CFM44190 - Deemed loan relationships: alternative finance: investment bond arrangements: conditions: exclusion of ‘profit-sharing’ arrangements

Reasonable commercial return and accounting tests

The Islamic concept of sukuk is an extremely flexible one. Sukuk that are issued to raise finance in capital markets will, in most cases, be economically equivalent to conventional debt securities, giving the holder a predictable return akin to interest. But this is not necessarily so: there is nothing to stop a company issuing sukuk which have the economic effect of profit-sharing or partnership arrangements, or which resemble equity rather than debt.

Example

X Ltd is a company carrying on a trade of cattle breeding. It wishes to improve its herd. It therefore issues a 3-year sukuk to investors and uses the subscription proceeds to buy a pedigree bull. The sale proceeds from calves or bullocks sired by the bull, and artificial insemination fees generated from the bull, are distributed to investors in proportion to their certificate holdings. After 3 years, the bull is sold at a profit, and the proceeds shared between the investors.

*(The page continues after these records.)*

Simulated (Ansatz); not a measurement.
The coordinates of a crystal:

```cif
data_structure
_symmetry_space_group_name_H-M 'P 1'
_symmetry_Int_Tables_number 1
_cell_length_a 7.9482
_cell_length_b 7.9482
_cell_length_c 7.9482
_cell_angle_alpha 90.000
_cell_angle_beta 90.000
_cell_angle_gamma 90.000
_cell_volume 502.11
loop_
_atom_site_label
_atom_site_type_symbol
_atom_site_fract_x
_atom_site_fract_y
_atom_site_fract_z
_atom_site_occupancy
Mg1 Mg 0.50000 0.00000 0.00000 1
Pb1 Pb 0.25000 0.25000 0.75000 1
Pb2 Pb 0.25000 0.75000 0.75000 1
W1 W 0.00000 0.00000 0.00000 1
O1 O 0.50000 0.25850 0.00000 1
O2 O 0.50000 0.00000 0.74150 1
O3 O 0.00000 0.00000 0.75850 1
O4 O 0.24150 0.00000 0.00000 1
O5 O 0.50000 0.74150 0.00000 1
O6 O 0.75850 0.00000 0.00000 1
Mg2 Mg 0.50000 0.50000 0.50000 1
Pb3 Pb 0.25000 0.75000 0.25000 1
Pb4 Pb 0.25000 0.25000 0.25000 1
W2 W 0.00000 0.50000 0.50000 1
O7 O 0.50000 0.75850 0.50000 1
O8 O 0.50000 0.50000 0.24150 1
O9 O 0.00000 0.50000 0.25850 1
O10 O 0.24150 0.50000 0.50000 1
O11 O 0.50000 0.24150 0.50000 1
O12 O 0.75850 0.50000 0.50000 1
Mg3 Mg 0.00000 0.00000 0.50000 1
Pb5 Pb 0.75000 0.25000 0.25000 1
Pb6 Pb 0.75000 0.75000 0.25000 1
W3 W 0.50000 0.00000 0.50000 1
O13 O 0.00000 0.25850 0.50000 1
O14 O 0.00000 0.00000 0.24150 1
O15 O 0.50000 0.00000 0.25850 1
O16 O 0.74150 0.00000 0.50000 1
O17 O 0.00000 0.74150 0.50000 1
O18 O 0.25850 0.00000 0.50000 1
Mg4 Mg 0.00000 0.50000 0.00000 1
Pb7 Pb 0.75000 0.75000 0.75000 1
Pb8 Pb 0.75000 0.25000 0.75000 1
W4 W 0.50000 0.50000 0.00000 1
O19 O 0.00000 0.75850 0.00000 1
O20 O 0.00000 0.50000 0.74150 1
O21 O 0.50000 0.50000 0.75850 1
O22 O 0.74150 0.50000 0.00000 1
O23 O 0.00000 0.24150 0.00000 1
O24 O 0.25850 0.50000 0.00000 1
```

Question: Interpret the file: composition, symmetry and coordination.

Here, the investors participate directly in the success (or failure) of the underlying husbandry business. The sukuk is less a financial instrument than an arrangement for sharing profits or losses. It would not be appropriate to tax this in the same way as an interest-bearing security.

Statutory provisions relating to other alternative finance arrangements require the alternative finance return to equate in substance to the return on an investment of money at interest. Such a test is not possible for sukuk, because the return may equate to discount rather than (or as well as) interest - or it may include the value of a conversion right. Instead, CTA09/S507(e) and (i) imposes two tests designed to distinguish those sukuk arrangements that are economically equivalent to debt securities. These are the requirement that the additional payments do not exceed a reasonable commercial return (CFM44200), and that they are accounted for as a financial liability (CFM44210).